The $388 billion spending bill recently passed by Congress has a few items welcomed by environmentalists, but overall they see the package as a bust for the environment.
The legislation wasn’t totally one-sided as it boosted expenditures for operating national parks and continued bans on oil drilling in national monuments and many offshore areas. Lawmakers also omitted business-sought provisions to help a huge Oregon logging project and to ease standards for some pesticide use.
Business groups said the spending bill, which with accompanying documents ran 3,646 pages, was too wide-ranging for either side to declare victory.
“I’d be hard-pressed to say it was a clear win,” Bruce Josten, a top lobbyist for the U.S. Chamber of Commerce, said about the legislation that lawmakers soon will send to President Bush for his signature.
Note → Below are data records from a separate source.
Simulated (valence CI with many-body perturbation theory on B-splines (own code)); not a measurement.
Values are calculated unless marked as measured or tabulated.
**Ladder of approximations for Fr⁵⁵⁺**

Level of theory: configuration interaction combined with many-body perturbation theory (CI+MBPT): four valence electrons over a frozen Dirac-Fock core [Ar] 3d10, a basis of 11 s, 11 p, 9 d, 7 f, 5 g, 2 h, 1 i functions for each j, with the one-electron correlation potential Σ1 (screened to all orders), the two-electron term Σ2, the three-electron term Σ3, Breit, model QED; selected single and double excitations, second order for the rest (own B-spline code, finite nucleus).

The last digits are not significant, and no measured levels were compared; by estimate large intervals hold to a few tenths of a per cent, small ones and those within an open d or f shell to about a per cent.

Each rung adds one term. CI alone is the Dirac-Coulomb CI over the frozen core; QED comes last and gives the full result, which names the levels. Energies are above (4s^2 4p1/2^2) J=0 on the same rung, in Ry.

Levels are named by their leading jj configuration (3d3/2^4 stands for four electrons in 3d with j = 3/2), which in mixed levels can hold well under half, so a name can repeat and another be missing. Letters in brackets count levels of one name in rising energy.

Even so, much of the measure reflected the pro-business orientation of Bush and Congress’ majority Republicans, who dominated the crafting of the package. Oil, ranching, timber and tourism all scored victories.
“This bill is harmful to the environment, there’s no question about it,” said Linda Lance, vice president for public policy for the Wilderness Society. “And to the extent that people see this as a way to do business in the future, that would be enormously harmful.”
With the GOP seeking to curb spending, the bill — financing every federal agency but the departments of Defense and Homeland Security — limits overall 2005 domestic programs to 1 percent more than last year.
The National Park Service gets $1.7 billion to operate its parks, a 6 percent increase that Blake Selzer of the National Parks Conservation Association called “one of the bright spots of the bill.”
Overall federal land acquisition, though, is about $166 million, well below its $444 million peak of three years ago. The Environmental Protection Agency gets $8.1 billion, 3.4 percent below last year, while agricultural conservation is cut 3 percent from 2004 to $999 million.
Ranching, logging, drilling controversies
One section opposed by environmentalists would let up to 900 ranchers forgo full environmental reviews when they submit for renewal their permits for grazing herds on National Forest Service lands.
The provision is aimed at helping the service reduce a backlog of nearly 3,800 permits that are up for renewal and would otherwise require intensive environmental analyses. Ranchers whose lands seem to lack serious environmental problems would qualify for the speedier process, eliminating what otherwise could be years of delay.
“It’s horribly wrong to eliminate people’s livelihood because the government was not completing its paperwork on time,” said Jeff Eisenberg, executive director of the Public Lands Council, which represents ranchers who use public lands.
Senate Appropriations Committee Chairman Ted Stevens, R-Alaska, a chief author of the bill, scored several victories for industry in his home state.
The measure would continue a year-old provision limiting the period for legal action available to opponents of logging in Alaska’s Tongass National Forest, the nation’s largest.
It also has a new provision giving 100,000 acres of Alaska’s Yukon Flats National Wildlife Refuge to a company that wants to drill there for oil and gas. In exchange, Doyon Ltd., a private company established by Congress for the benefit of native Alaskans, will give land to the refuge, a haven for waterfowl and other animals that is nearly triple the size of Connecticut.
The provision has angered many environmental groups.
“You shouldn’t be swapping land inside a wildlife refuge,” said Betsy Loyless, a League of Conservation Voters lobbyist.
Supporters say the government will receive valuable habitat land while Doyon gambles that it will find minerals on the parcel it receives.
“We have a charge to tend to the social and economic well-being of our shareholders,” said James Mery, a Doyon vice president.
Georgia seashore dispute
Another section weighs in on a dispute on the other side of the country, allowing continuation of motorized tours of Georgia’s Cumberland Island National Seashore.
About half of Cumberland, the East Coast’s largest undeveloped barrier island, is a federal wilderness area where vehicles are supposed to be forbidden. It also is dotted with historic structures and opulent estates.
Environmental groups have sued to try stopping the tours and the use of roads through the wilderness section of the island. The bill will allow the continued use of the roads and up to eight tours daily.
The legislation also:
- Thwarts opponents of snowmobiles in Yellowstone National Park by allowing the same 720 snowmobiles per day as last year.
- Blocks a court order won by environmentalists requiring the removal of three 70-year-old outfitter camps from Idaho’s Frank Church-River of No Return Wilderness.